Looking forward to more discussion.
Shashank Saxena.

Hi Shashank,


  1. So, I don’t see a need to distinguish between lattice sites and interstitial sites in the way you do. If you want to do interstitial alloying as you describe. I think you can just set the atomic fractions for “sites” to all zeros except for the pure element of the site. Unless I’m missing something?

  2. I see a couple of challenges with the scheme you propose.
    a) The kim-api does not establish an ordering of the species that a PM supports. Instead, it allows the PM to specify a unique speciesCode integer to designate each supported species. These integers are not required to be sequential.
    This means we would have to establish a definition for the mapping between supported species and the corresponding column of the particleAtomicFractions array.
    b) There is no convenient way to determine the number of species a PM supports. It can be determined by looping over all species defined by the kim-api and using the GetSpeciesSupportAndCode routine.
    Thus, it would be cumbersome for a Simulator to determine the necessary size of the particleAtomicFractions array.
    c) Some PMs support a large number of species.
    This would mean that your proposed particleAtomicFractions array would become very large and require a significant amount of memory. I think we’ll likely need to consider some sort of “sparse” specification of the atomic fraction information.

I don’t really have anything better to suggest at the moment.

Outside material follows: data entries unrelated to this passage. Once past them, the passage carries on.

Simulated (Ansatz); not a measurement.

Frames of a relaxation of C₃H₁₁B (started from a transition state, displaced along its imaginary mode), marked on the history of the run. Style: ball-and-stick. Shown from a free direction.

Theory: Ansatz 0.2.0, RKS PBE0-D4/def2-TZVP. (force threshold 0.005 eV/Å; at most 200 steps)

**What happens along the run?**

One thought that might be worth consideration is:

The kim-api could be extended to support a mode where species names could be arbitrary strings (perhaps with a limited character set) defined by the PM. (This would be a useful feature for supporting the “atom-types” of “bonded force-fields”.) Then, an additional convention could be established for alloy potentials of the type being considered here. For example, a Simulator could pass a string like “Ni51.3Ti48.7” to GetSpeciesSupportAndCode and the PM could parse this string to establish the atomic fractions of interest. Then, the PM could assign a unique speciesCode to this set of atomic fractions for the Simulator to use as usual.

Probably we would want to create some helper routines as part of the kim-api to facilitate PMs parsing such strings and managing storage and lookup of the species codes to atomic fractions specification.


Hi Ryan,
Thank you for your reply!

  1. I agree that we can do so to make it more general and not distinguish between lattice and interstitial sites.

  2. It is correct that a mapping needs to be then established as said, and the concentration matrix would be huge for many species. The issue of the simulator counting the number of species supported by a PM could be solved by adding another routine (say ‘GetNumberOfSpecies’) supported by the API, and which will be inside the PM’s then.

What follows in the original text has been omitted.